Closing Philly's racial achievement gap: A long, bumpy road
by Ron Whitehorne
Despite the 1954 Brown vs. Board of Education Supreme Court decision rejecting “separate but equal” schools in America, it took years for districts like Philadelphia – as racially segregated in some ways as any in the South – to focus attention on the gap in academic performance between Black and White children.
As the courts here grappled with the question of desegregating the city’s schools in a long-running legal action, a succession of school administrations employed various strategies to boost achievement among low income students of color. But more than a half century after Brown, wide racial gaps in both opportunities and outcomes remain.
Racially isolated schools “continue [to have] much less experienced teachers assigned to them and receive no compensatory programs in exchange,” said Michael Churchill, the attorney representing community groups in the lawsuit addressing segregation and equity.

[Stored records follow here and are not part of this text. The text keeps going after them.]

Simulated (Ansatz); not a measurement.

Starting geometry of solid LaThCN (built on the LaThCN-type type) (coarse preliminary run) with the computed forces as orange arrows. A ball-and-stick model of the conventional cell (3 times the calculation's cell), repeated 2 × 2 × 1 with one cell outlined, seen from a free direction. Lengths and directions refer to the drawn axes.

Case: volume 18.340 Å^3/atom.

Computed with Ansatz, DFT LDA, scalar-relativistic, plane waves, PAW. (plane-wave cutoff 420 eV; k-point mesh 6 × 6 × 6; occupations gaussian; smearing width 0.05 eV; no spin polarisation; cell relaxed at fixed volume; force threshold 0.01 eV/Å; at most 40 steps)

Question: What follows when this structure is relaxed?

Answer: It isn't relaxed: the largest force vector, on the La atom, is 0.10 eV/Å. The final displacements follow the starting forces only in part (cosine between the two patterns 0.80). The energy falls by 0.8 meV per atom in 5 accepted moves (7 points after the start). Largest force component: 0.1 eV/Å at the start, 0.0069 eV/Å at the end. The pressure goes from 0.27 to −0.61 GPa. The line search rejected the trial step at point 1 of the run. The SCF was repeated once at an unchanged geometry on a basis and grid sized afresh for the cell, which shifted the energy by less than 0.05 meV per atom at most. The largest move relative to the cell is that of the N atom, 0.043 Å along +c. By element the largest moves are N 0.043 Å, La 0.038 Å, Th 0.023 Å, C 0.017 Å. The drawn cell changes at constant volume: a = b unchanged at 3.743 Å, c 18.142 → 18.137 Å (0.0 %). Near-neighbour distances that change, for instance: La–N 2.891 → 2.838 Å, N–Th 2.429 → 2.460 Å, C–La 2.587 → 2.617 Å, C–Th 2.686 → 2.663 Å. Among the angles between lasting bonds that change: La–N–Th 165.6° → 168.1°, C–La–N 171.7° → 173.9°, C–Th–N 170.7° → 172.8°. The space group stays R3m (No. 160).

“Advanced placement and high standards classes are less available in the neighborhood high schools [attended mostly by] minority students,” Churchill added.
Desegregation debates
Beginning in 1968, the Pennsylvania Human Relations Commission (PHRC) sought strong measures, including mandatory busing, to desegregate city schools. In Philadelphia, as in other northern cities, White resistance to desegregation was broad and deep, and the District vociferously fought the resulting lawsuit.
Among African Americans, in part because of the strength of this resistance, community-based movements beginning in the 1960s focused on demands that they believed would raise Black student achievement. They included changing the curriculum to promote a positive view of Black history, greater community control over how schools are run, and a more equitable distribution of resources.
Gains made in these areas in the 1960s during the reform administration of Mark Shedd were reversed after the election of Frank Rizzo as Mayor. Rizzo fired Shedd and presided over a period of stagnation marked by falling test scores, rising absenteeism, and political patronage. Budget problems and teacher strikes further crippled the system during the ’70s and early ’80s.
In the late 1970s, pressure from the PHRC lawsuit resulted in one lasting reform: the creation of several magnet schools as a tool to promote desegregation, such as the High School for Creative and Performing Arts (CAPA).
The appointment of Constance Clayton in 1983, the city’s first African American superintendent and a respected educator, raised expectations for equity. Clayton introduced a standardized curriculum and moved to end social promotion. An initiative to restructure the city’s comprehensive high schools was launched.
Over her 11-year tenure, test scores showed modest movement but then leveled out. The new curriculum was faulted by teachers for rigid pacing schedules. There was a de facto return to social promotion, and high school restructuring was torpedoed by the teachers’ union and administrative resistance.
Hornbeck and Judge Smith
The appointment of David Hornbeck as superintendent in 1994 again raised hopes, coinciding with an upsurge in activism and a major shift in the 25-year legal battle.
Commonwealth Court Judge Doris Smith moved it away from a focus on desegregation and towards improvements in “racially isolated” schools. In a February 1994 decision, Judge Smith wrote: “The record amply demonstrates the school district has not provided … equal allocation of resources, or a commitment to eliminating racial imbalances in the schools.”